|By G. Michael Dobbs|
There are a lot of subjects floating around the office this week, so let's get to some.
Recently, American International College (AIC) sent me a copy of the President's Annual Report and it carried a lot of good news. Most folks remember that just a few years ago the future for AIC was pretty dim with stories concerning financial mismanagement. The management team, headed by President Dr. Vincent Maniaci, has now finished two consecutive fiscal years with balanced books and the student body has increased by 22 percent.
Colleges add much to our communities and it's excellent to hear that AIC has made such great progress in such a short length of time.
In the recent issue of "Boston Globe's Globe 100" magazine supplement, two Western Massachusetts businesses were highlighted in the "A Day in the Life" section. With the headline "Every working day in Massachusetts we produce." photographer Essdras M. Suarez took photos of the "$4.12 million worth of 'Monopoly' money at the Hasbro plant in East Longmeadow" and the "46,200 gallons of ice cream plus 796 gallons of fudge topping at the Friendly Ice Cream Corp. in Wilbraham."
Perhaps because I'm the son of an Air Force officer who served in three wars, I'm a little sensitive to such scenes, but I found it difficult not to tear up a bit when I was covering the return of a group of local Air Reservists last week who came back home after a deployment of over four months in Afghanistan.
I always find it a little intrusive to cover such events as I think families and friends should be able to celebrate the return of a loved one without a camera stuck in their faces or a reporter asking the stupid but typical question, "How does it feel to be back home?"

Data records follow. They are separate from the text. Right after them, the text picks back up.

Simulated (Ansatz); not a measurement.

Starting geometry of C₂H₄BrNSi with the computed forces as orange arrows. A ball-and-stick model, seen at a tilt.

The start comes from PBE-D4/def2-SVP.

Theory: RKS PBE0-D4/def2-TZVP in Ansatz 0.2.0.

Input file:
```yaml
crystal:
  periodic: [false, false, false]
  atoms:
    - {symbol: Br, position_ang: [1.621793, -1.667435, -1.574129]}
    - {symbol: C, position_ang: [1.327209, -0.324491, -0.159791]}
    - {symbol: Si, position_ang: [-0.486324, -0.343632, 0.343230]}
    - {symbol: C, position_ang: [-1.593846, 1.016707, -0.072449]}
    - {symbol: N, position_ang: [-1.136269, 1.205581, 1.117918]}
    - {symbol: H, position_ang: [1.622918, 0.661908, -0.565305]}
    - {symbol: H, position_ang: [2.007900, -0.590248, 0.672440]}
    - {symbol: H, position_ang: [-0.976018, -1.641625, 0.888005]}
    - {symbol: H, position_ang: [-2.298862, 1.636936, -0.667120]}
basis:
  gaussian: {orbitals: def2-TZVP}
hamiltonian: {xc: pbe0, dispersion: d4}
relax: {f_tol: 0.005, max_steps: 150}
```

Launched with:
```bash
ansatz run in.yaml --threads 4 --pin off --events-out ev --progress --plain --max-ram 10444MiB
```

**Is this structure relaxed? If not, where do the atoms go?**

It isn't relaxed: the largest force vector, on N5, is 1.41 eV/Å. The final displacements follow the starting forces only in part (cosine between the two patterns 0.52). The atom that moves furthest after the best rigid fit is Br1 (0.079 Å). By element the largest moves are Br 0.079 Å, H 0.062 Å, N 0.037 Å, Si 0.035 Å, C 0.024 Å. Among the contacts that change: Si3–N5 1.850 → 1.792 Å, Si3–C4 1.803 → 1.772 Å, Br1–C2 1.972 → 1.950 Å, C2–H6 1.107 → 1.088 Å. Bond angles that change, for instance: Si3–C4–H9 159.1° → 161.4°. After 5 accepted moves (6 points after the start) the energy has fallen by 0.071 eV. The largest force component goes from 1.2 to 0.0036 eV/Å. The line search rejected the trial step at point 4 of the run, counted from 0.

No one is going to say they'd rather be in a war zone.
I did ask the reservists I interviewed what their civilian job was and one told he was currently unemployed, having been laid off from his job last year.
There seemed to be a sort of injustice that someone who has willingly agreed to serve his nation must now face trying to find a job because his current tour of duty is over.
Don't we owe our service men and women help in finding decent civilian jobs?
And speaking of injustice, why do the programs serving victims of domestic violence have to go with hats in their hands to the Legislature and governor looking for more funding when the rates of murders at the hands of batterers have doubled in Massachusetts?
Last week, the members of the Jane Doe Coalition from Western Massachusetts met at the offices at Womanshelter/Compa eras to discuss support for an amendment that would increase state support of programs to assist domestic violence victims.
In Massachusetts, only one in seven victims of domestic violence have the chance of finding a shelter program. That's a true shame.
Please contact your state representative and senator and urge them to support additional funding for these very vital programs.